CALIFORNIA LABOR & EMPLOYMENT LAW QUARTERLY
Official Publication of the State Bar of California Labor and Employment Law Section.
Vol. 13, No. 3 Fall 1999
The Sole Practitioner
Toni Jaramilla leans back in her chair, late on a Friday afternoon. “I always wanted to represent victims in civil rights claims. Labor and employment law allows me to do that. I am able to do what I always wanted to do.”
It isn’t always easy for her to remain detached from her clients’ problems. “It is challenging, It becomes emotional when you are dealing with clients who are devastated because they lost their job by virtue of their gender or employees who have devoted twenty or thirty years to a company and have been let go for some discriminatory or retaliatory reason.”
I take a lot of these cases personally, not in a bad way, but I see the human side of it. I think if you litigate on the defense side, you may just see a name on a complaint and you don’t want to hear some of the things they have gone through.”

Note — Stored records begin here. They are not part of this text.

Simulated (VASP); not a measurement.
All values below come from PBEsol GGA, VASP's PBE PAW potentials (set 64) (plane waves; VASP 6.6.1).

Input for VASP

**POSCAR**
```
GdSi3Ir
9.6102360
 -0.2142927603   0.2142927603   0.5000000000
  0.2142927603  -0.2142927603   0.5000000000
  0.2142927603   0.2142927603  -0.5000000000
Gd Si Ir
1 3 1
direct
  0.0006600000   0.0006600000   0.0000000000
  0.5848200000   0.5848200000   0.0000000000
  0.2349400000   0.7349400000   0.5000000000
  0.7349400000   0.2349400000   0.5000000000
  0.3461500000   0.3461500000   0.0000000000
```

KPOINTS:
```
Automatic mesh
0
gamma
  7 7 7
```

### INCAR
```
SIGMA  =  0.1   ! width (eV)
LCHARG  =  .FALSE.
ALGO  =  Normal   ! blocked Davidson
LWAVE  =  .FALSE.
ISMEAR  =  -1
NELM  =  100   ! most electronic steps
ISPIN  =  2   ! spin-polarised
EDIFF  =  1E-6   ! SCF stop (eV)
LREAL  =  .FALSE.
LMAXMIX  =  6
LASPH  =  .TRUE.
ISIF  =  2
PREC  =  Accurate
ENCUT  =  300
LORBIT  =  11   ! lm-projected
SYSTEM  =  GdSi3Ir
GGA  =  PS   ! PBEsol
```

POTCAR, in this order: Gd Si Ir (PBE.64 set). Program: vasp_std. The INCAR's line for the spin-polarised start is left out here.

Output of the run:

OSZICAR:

As a sole practitioner, Toni faces concerns and difficulties that attorneys at law firms do not. “If I am out of the office, I don’t have a larger selection of attorneys that will take over. Also, if I want to take a week’s vacation, I have to make arrangements so that my case load is monitored and things don’t fall through the cracks. That is the biggest challenge as a sole practitioner.
Solo practice does offer immense rewards for Toni, however. “I chose solo practice because I wanted to get down into the trenches. I never thought about going to a big or even medium-sized firm. If I were at a big firm I think that I would be stuck in the library. Here, I can strategize and litigate a case from start to finish. I pick and choose my own cases. My expectations coming out of law school are exactly what I am doing.”
Meeting the expectations one has as a law student is seemingly rare and is partially the basis for Toni’s job satisfaction. Toni loves employment law and the opportunity it provides her to help people. “I enjoy what I do, I enjoy the area of law. It is a sexy area but also a noble one. You see a change in your clients from when they first come through your door and they are devastated to when the case is over and they now have the sense of closure to a difficult chapter of their lives. It is tremendously fulfilling.”
“Also, employment law is changing so often, there are always new issues that come up in these cases. You are constantly challenged and you will never get bored.”
Asked about being a minority woman, Toni doesn’t hesitate. “I encounter problems all the time. Some of my adversaries underestimate me. I have four strikes against me—I am a woman, I am of color, young, and a sole practitioner. Some opposing counsels think ‘she isn’t as competent’ or ‘she doesn’t have the backup’ and so that is frustrating. I accept that, I don’t like it but I work harder and prove them wrong. But such stereotyping shouldn’t have any place in this profession.”
Toni describes herself as “compassionate. To the point where I can feel what my clients are going through. I am also an idealist. I want to believe that people are going to do the right thing. I am often amazes by the stories that clients bring to me and surprised by the companies involved. Then I send my investigators to follow-up and sure enough, I find corroborating evidence. I suppose that I should not be such an idealist,” she sighs.
Her solo practice has given her the opportunity to be “down in the trenches”, leading to a wealth of experiences that many young attorneys only a few years out of law school are deprived of. “I am always meeting great people too, including clients and opposing counsel. I have met interesting attorneys who have a great style and we become colleagues and even friends after the case is over. They refer clients to me when they have a plaintiff’s case that they can’t take. I consider that a compliment.”